16 August 2012

Copenhagen: bikes, bins and garbage


I have never been to a more filthy city than Copenhagen; beautiful but filthy.

The guide book says Scandinavians are touchy about tourists criticising them so let’s look at Bergen or Oslo just across the water as well. All three are great tourist cities – particularly if you manage to score one of the five days a year in Bergen when it’s not raining. All are easy to get around if you ignore the fact that Copenhagen bus maps and timetables are difficult to find. All three have great food that poor Aussie pensioner-tourists can afford. Anyway, snuffling out cheap, obscure bistros is much more fun that simply consulting your Michelin Guide (number of stars equals number of years in advance required to book). All three have great suburban train systems that connect to very frequent country systems. And when you get stuck people will happily help.

Copenhagen’s bikes deserve a tourist star in their own right. None of the macho status stuff we get in Melbourne. Not a thread (?) of lycra in sight. Dad pedalling like mad, Mum and the kids in a box-sort-of-thing out front and everybody getting stuck into ice-creams. And the thousands of commuter-riders don’t yet appear to have found the sport of attempting to kill tourists who amble all mind-in-neutral onto the bike lanes.



What Copenhagen does have as well is rubbish in huge quantities. Walk across the Børsgade bridge over the canal. Every crevice, every crack is full of cigarette butts; thousands of them. Drink cans and coffee cups wedged into the bridge superstructure suggests clean-up is an annual event if at all. Suburban streets are much the same; dray-loads of cigarette butts in gutters and on footpaths.

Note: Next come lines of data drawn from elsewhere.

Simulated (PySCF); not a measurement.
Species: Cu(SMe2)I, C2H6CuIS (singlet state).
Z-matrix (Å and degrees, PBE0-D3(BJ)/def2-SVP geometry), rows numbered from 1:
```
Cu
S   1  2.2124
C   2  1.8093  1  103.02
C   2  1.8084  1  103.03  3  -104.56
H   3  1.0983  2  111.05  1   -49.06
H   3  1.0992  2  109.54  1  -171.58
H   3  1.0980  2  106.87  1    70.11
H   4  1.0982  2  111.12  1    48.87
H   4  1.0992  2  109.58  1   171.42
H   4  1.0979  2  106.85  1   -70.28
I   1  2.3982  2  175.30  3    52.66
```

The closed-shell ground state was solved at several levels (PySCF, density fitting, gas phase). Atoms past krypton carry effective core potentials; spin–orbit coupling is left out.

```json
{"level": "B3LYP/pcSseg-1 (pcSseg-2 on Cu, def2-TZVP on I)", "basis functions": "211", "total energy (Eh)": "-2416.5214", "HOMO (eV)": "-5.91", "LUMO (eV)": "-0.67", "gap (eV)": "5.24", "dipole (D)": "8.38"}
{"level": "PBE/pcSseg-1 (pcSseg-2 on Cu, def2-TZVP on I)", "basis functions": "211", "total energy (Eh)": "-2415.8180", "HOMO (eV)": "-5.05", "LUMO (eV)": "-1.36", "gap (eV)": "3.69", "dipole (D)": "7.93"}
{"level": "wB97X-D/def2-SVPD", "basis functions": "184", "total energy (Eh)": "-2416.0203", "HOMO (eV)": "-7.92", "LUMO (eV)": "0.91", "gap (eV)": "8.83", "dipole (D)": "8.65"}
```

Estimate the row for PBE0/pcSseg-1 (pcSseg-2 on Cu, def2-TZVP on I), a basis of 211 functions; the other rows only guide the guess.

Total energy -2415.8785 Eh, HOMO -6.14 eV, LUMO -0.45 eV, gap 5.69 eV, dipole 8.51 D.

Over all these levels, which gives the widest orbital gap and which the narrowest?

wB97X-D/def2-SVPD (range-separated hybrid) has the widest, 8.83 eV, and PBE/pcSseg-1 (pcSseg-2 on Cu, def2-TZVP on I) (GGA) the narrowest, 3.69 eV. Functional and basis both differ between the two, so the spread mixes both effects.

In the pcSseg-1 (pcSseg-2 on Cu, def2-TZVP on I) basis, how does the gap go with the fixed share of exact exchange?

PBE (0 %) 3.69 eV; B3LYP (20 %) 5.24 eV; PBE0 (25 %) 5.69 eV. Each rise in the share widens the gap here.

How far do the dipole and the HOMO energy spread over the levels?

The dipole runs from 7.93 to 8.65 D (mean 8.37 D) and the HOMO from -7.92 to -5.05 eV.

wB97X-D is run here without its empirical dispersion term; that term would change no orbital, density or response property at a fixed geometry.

Norreport Metro station opens above the fabulous driverless trains that run every two or three minutes. On the surface a monumental bike rack that doubles as a giant pissoir. The stink is overpowering. The glass skirt panels of the escalators to the platforms are all lavishly decorated with dribbles of melted ice-cream or some sugary liquid. And on a Sunday morning about 10 am dried vomit still festoons the platform rubbish bins.


The bright yellow Havnebussen (water ferry) commutes between the Nyhavn ferry terminal (a few metres from the Royal Danish Playhouse) and the Copenhagen Opera House just across the water. Under the Nyhavn jetty’s wooden seat, two neat piles of human shit. They were there for more than 24 hours quietly drying in the morning mist.